The Miami Dolphins still have four picks left in the 2019 NFL Draft. Which positions should and will be addressed by the time the dust settles on on the 209 NFL Draft?

With the trades that came yesterday on Day 2, the Dolphins are left without a fourth-round pick. They used pick 116 as a kickback-pick to the Saints when trading down from 48 to 62. Although they scooped the Saints’ 2020 second-rounder, the Dolphins will now have to wait until pick 151 to get their first selection of the day.

At 151, partway through the fifth round, the Dolphins could still get some good value. I would look for them to go in on the edge rushers. Some guys I would personally like to see at that pick are Arkansas State’s Ronheen Bingham, Eastern Michigan’s Maxx Crosby, Georgia’s Jonathan Ledbetter, Iowa’s Anthony Nelson, or Oregon’s Justin Hollins.

Charles Omenihu is surprisingly still available, but I expect him to be selected sometime during the fourth round. Here’s a more comprehensive list of available edge rushers from Bleacher Report’s Matt Miller.

I also expect the Miami Dolphins to address the offensive line again at some point during Day 3. Michael Deiter, the third-round pick, is a good start, but I’d like to see another draft pick get dedicated to the interior offensive line. I wouldn’t be upset to see the Dolphins select a right tackle, either, even if Jesse Davis is already tentatively penciled in there.

Some targets that I’d like in the later rounds include Clemson’s Mitch Hyatt, Notre Dame’s Alex Bars, Arkansas’ Hjalte Froholdt, Kentucky’s Bunchy Stallings, Florida’s Martez Ivey or Miami’s Venzell Boulware. Here are some more prospects that could be available later today for the offensive line. Here’s a second perspective from Kevin Brown on some of the talent still on the board for Day 3, as well.

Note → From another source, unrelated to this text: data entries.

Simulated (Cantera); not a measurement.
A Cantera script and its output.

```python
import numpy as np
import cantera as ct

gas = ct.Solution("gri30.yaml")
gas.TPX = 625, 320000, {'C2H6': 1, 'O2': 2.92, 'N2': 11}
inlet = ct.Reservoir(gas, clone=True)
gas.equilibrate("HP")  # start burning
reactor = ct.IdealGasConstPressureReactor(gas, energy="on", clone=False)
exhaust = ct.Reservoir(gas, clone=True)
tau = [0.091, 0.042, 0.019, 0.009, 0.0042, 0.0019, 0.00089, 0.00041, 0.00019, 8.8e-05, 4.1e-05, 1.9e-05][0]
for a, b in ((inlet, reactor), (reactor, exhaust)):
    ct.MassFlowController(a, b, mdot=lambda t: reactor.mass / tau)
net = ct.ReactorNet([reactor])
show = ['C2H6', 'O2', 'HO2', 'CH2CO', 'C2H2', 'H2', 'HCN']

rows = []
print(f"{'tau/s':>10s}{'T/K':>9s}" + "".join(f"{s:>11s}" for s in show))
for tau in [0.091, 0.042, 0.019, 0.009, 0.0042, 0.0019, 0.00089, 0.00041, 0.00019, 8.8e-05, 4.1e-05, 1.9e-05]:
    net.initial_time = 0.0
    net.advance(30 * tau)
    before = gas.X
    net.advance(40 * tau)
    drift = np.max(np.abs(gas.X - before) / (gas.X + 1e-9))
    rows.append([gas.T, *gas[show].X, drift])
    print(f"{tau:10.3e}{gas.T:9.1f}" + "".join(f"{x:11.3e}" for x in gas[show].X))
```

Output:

The third position I’d like to see get selected is cornerback or safety. There are still some hidden gems available and some of them could still be available in the seventh round.  Some of my personal favorites include Sheldrick Redwine from Miami, Xavier Crawford from Central Michigan, Jimmy Moreland from James Madison, Hamp Cheevers from Boston College, Ka’dar Hollman from Toledo, and Blace Brown from Troy. Here are some rankings for the best remaining defensive backs.

The final position I would address is quarterback. Yes, you read that right. I’m still taking a flier on a late-round quarterback and keeping three of them on the roster for 2019. Josh Rosen is the new kid on the block, but I would nab someone like Garnder Minshew with the 234th and final selection for the Dolphins. For a better understanding of the late-round quarterbacks, here’s a piece I did talking about the deep-dive prospects.

Once it’s all said and done, I am hoping that the Miami Dolphins will have drafted several of these positions. Edge, DB, offensive line and quarterback are on the wish list for the remainder of the draft.